I am almost a charter member of the First Assembly of God Church here in Perryton, Texas, but for the past 37 years I have been a member of another church. We had raised our children in the AG, and I had been an active member for several years. Off, and on, my dear AG church was plagued with evil, and so remained a struggle for many years. It did manage to relocate in a large, beautifully built building, and for one year my husband and I went back to our first love. We found the same old evil spirit was there, and we had to go back to the church we had been a member of for 25 years. That church was home to over 250 members who were successful business people, and who treated everyone with respect. The thing is, it was not the faith that neither of us had grown up in. My heart remained in the AG, while my body attended another church. After 18 years of asking God to deliver me to my own faith, the answer finally came.


Yes, the last Pastor stayed for 18 years, and left with only a hand full of members to deal with the fate. At first I was skeptical, and was told there was nothing left but a building with a large mortgage, and it probably would be sold. After 18 years, and a financial report like that, was God really answering my prayer? I felt so sure it was God, yet how could I leave my long attended church without more surety than that? I had to find out first hand. The church had been without a pastor for two months, and still is without, when I made the decision to step out on faith.


This morning I attended the First AG church that I helped found, and was nourished by it's older members who were so precious to me. I was in my early twenties, and had two small children when we moved to Perryton, and we never missed a service for years. I was impressed this morning although I did not get the red carpet laid out to me. Most of the people there (which were few,) never knew me from attending the church before. All older members had moved out. I did not expect the red carpet welcome, and instead I went around and introduced myself to most everyone. I'm sure those people were wondering “what is this.” The Superintendent from the AG district was there to meet with the members, about their future. He made it clear that the district had no intentions of selling the property. He made sure the people need not worry, because he could feel the spirit there this morning. “We will get you a pastor, and get you through this,” he promised.

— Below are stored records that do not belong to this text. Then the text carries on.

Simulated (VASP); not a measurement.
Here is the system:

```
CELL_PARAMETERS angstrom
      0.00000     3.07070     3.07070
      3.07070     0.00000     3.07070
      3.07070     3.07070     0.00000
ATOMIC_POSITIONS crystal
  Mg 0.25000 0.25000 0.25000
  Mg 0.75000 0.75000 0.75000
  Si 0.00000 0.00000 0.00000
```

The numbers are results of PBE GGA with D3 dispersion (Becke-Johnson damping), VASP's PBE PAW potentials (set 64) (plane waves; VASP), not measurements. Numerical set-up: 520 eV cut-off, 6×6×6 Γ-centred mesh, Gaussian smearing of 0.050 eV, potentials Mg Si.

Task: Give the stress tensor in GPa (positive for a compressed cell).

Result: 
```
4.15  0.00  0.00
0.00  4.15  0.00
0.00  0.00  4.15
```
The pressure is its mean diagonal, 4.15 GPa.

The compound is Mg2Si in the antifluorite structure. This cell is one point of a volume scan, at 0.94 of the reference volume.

I mentioned in my blog yesterday that I hoped to get an invite for lunch today, I had no idea the church would be having a pot luck lunch. I got invited, and enjoyed a nice lunch while fellow shipping with friends I was making at the same time. At this time I cannot say it is a done deal, but I feel more positive today than I did yesterday. At least I am rejoicing, and have a lot more faith.


God Bless
Myrtle Jean Sharp




Saturday, February 2, 2019

Jean's Comment's: "Today Is A Special Wedding Anniversary"

Jean's Comment's: "Today Is A Special Wedding Anniversary": Today February 2, 2019, my husband and I would have been married 69 years. These past 6 years have been hard to manage. 2-2-2019 Perryton,...

"Today Is A Special Wedding Anniversary"

Today February 2, 2019, my husband and I would have been married 69 years. These past 6 years have been hard to manage. 2-2-2019 Perryton, TX
 
At the end of this day I have finished my work task, and am ready for my special day tomorrow. I have mixed emotions, but am ready for the show down. Surly this is a moving of God upon my life. My hair dresser was out of town so I did my hair myself, I think I like it better than when the hair dresser does it. I have my Sunday church outfit picked out, and I am very excited. I cannot explain myself any more, but hope to a little later on. A miracle is about to happen, and there is no other way to explain it. I am hoping my husband is looking down on me at this time. He would be pleased.


I painted almost 3 hours today. I loved every minute of it, and can't wait to get back to it again. Everything is just coming back the way it should, and I can say my life has changed for the better. I told a friend that I have waited 15 years for this to happen, and I'm not for sure if it is real or not, just yet. She told me God bottles up our prayers for a very long time when He needs to. But He never lets them go sour. At other times He answers immediately. I believe that with all my heart. This friend does not live here, but she made me promise I would follow my feeling to step out by faith. What would we do without good Christian friends?


I have no plans for tomorrow other than church, but I am hoping for an invite out for lunch. Such little insignificant things as this I do not ask God for. He sometimes gives me the desires of my heart without asking him. However, I will be happy to come home and fix my own lunch. I am prepared for either situation. I just love the fellowship when eating with someone else. I did sleep well last night after 4 o'clock since it was almost 2 o'clock when I went to bed. I didn't get up till 9. I'm so hoping to get to sleep earlier tonight. I cannot sleep late tomorrow.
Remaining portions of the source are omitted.